DISCLAIMER: yes, this is a mushy Valentine's Day post about love
I unexpectedly met my boyfriend my sophomore year of college. I say unexpectedly because I was in no way, shape, or form, looking for a serious relationship or anything that resembled it. In fact, the first time we met, I was actually in between situationships convincing myself that serious monogamy did not exist in college. But that's the thing about convictions, the moment we're sure we're right, our experiences tend to transform our perspective in its entirety.
With that being said, a few days after moving into my first apartment in Philadelphia, my best friend / roommate and I decided that we would celebrate our new space and her birthday simultaneously by throwing a party. The day of the party I found myself rushing around trying to accommodate guests, unpack the last of my belongings, AND make sure that my best friend had the happiest birthday. In the midst of all this, my now-boyfriend and I kept making eye contact with each other so I decided to say something. Shortly after introducing myself, I found out that we were both from D.C. and that our dads grew up with each other.
The night progressed, and he eventually left without saying good bye, but not before leaving his business card on my kitchen counter. Admittedly, I thought this was an extremely corny move on his end, but something urged me to text him anyway, and well... the rest is history.
After dating for a while, it was clear that I had feelings for him and that I was taking our relationship pretty seriously. From the moment we went on our first date, he treated me like a literal princess and although this was the treatment I had always dreamed of receiving, I still found myself never really quite content or satisfied. I could not put my finger on it, but something was definitely missing.
From the outside looking in, everything seemed fine. I should have been the happiest girl in the world, but I kept convincing myself that I was undeserving of this type of love and happiness. I kept convincing myself, for whatever reason, that this did not happen to girls like me.
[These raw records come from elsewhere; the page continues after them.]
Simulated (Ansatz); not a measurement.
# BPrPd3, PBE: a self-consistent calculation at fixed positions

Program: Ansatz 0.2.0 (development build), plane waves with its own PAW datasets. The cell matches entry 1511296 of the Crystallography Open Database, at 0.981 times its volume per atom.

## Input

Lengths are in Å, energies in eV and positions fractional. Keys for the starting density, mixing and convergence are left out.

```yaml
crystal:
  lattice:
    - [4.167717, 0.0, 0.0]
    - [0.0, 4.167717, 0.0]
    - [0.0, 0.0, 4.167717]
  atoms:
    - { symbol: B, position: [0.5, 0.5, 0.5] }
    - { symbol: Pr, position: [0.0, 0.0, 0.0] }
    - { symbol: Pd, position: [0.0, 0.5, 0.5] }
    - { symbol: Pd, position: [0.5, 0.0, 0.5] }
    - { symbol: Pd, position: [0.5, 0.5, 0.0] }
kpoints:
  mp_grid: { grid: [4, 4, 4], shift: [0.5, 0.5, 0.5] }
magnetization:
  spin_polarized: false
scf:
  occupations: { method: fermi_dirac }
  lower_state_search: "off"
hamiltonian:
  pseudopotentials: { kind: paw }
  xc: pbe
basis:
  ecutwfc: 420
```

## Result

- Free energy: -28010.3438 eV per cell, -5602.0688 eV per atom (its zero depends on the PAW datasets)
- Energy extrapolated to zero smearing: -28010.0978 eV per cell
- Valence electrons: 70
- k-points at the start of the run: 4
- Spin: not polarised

Too often when the concepts of self-image and self-esteem are discussed, only two extremes are presented -- the people who love themselves so much that it's considered unhealthy, and the people who have little to no love for themselves at all. But as with many things represented in the media, I was unable to see myself represented in either extreme.
So where exactly did I fall on the self-love spectrum? A few years ago if somebody would've asked me if I loved myself, the answer would have been absolutely, however that wasn't the truth or at least not the whole truth. See the thing is, I only loved parts of myself, the parts that did not expose my imperfections, the parts that did not force me to be introspective. Because of my inability to love all of myself, I would actively self-sabotage my relationship along with many other aspects of my life.
It wasn't until the spring of 2016, after making it out of one of my darkest moments, that I was able to realize that I was worthy and deserving of all things good, including but not limited to a healthy relationship.
Although I am still very much on a journey of actively loving myself (because it honestly never ends), I would like to share 3 things with you that I have come to know thus far:
1) it's not easy - peeling through all of your layers and forcing yourself to be introspective can be difficult, and sometimes jarring, however all of those layers and dimensions make you unique and it is important to embrace that.
2) be willing to do the dirty work - of course it's easy to love all the good things about yourself, who doesn't? but real self-love is about identifying the things you don't love about yourself and finding healthy ways to address them.
3) be realistic - just because you've declared your love of self doesn't mean that everyday forward will be sunshine and flowers. there will be days that may seem dark, but life is all about balance + duality. Through love, you are light, and light cannot exist without darkness. accept the contrast.
While my relationship is far from perfect and we definitely still have our days, I am now more happy and content than I have ever been before. I feel love now more than ever and I know that I am so deserving of it all.
So on this Valentine's Day, as you celebrate love with that special someone, or a friend, or maybe even yourself, I encourage you to do the dirty work and be introspective and learn to love all parts of yourself. The love you're looking for, whether it be romantic or platonic, will externalize once it's internalized.